If you’re looking for a place to get sushi tonight, there’s no doubt about what to do. You call up a map on your phone and get a top-down visual representation of where you are in the world in relation to your destination. In the nineteenth century, that way of looking at space was brand new, and fascinating to many Americans. Donald A. DeBats, a professor of American studies, writes that map companies seized on the opportunity to show people their communities from this new perspective, using marketing campaigns that stroked the egos of wealthy local citizens.
Between 1850 and 1880, cartographers roamed the country, mapping about 5,000 counties—many of them more than once. Unlike previous government-run land surveying, these projects were about producing attractive consumer products. New forms of color lithography allowed mapmakers to produce images showing not just roads, rivers, and towns but schoolhouses, churches, blacksmith shops, and even notable private homes. Besides labeling prominent families’ estates, the maps sometimes included sketches of farm owners, buildings, and livestock. In a time before balloon flights became popular, this was the first opportunity many people had to visualize their place in their community.
Map-makers’ marketing strategies built on the existing practice of peddling “mug books” featuring complementary blurbs about the local notables who paid for them. One contemporary account describes canvassers wandering the country roads with surveying tripods in the hopes of attracting a well-known citizen, “the bellwether of the flock,” to back the enterprise.
DeBats focuses specifically on a three-by-four foot map of Kentucky’s rural Garrard and Lincoln Counties, outside Lexington. It was produced in 1879 by the D.G. Beers and J. Lanagan Lithography Company. DeBats notes that it’s a very good piece of cartographical work. It details elevation contours; names creeks, ponds, and bridges; lists churches by denomination and the race of the congregation; and marks notable places, including one simply identified as “Poplar Stump.”

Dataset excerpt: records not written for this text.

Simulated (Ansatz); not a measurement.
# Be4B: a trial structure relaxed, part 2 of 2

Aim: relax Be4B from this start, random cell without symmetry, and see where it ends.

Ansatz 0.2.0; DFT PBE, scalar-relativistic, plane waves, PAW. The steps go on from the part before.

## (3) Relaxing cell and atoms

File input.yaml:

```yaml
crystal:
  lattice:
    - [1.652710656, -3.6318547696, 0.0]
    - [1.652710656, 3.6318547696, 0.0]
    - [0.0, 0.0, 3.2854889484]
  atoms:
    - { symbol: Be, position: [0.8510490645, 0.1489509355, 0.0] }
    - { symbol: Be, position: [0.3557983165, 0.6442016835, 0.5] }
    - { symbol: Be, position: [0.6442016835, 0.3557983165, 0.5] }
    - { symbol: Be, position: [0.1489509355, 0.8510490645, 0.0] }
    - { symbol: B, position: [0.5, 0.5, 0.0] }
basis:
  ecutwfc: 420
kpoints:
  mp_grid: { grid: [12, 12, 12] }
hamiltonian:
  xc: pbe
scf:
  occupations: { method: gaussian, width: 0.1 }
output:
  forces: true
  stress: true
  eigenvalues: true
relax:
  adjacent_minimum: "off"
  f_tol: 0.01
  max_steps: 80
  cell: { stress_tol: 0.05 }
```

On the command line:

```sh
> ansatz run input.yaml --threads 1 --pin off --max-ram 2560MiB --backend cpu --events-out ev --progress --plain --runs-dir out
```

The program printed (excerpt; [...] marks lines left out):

The map also offers insight into social hierarchies. Large estates were generally listed by their owners’ full name, acreage, and the name of the property. Some smaller ones included the same information—presumably because the owners paid for the privilege. Other residents were identified on the map with initials alone, while many weren’t listed at all. Not surprisingly, the least wealthy residents were least likely to be included. And, while the 1880 census indicated that the area was forty-one percent black, ninety-five percent of those named on the map were white.
DeBats notes that the hierarchies reflected on the map represent an inevitable outcome of producing an informational tool for profit. The people with money are able to make themselves visible. Similarly, that sushi place you find today on your phone may be showing up as part of a paid advertising campaign.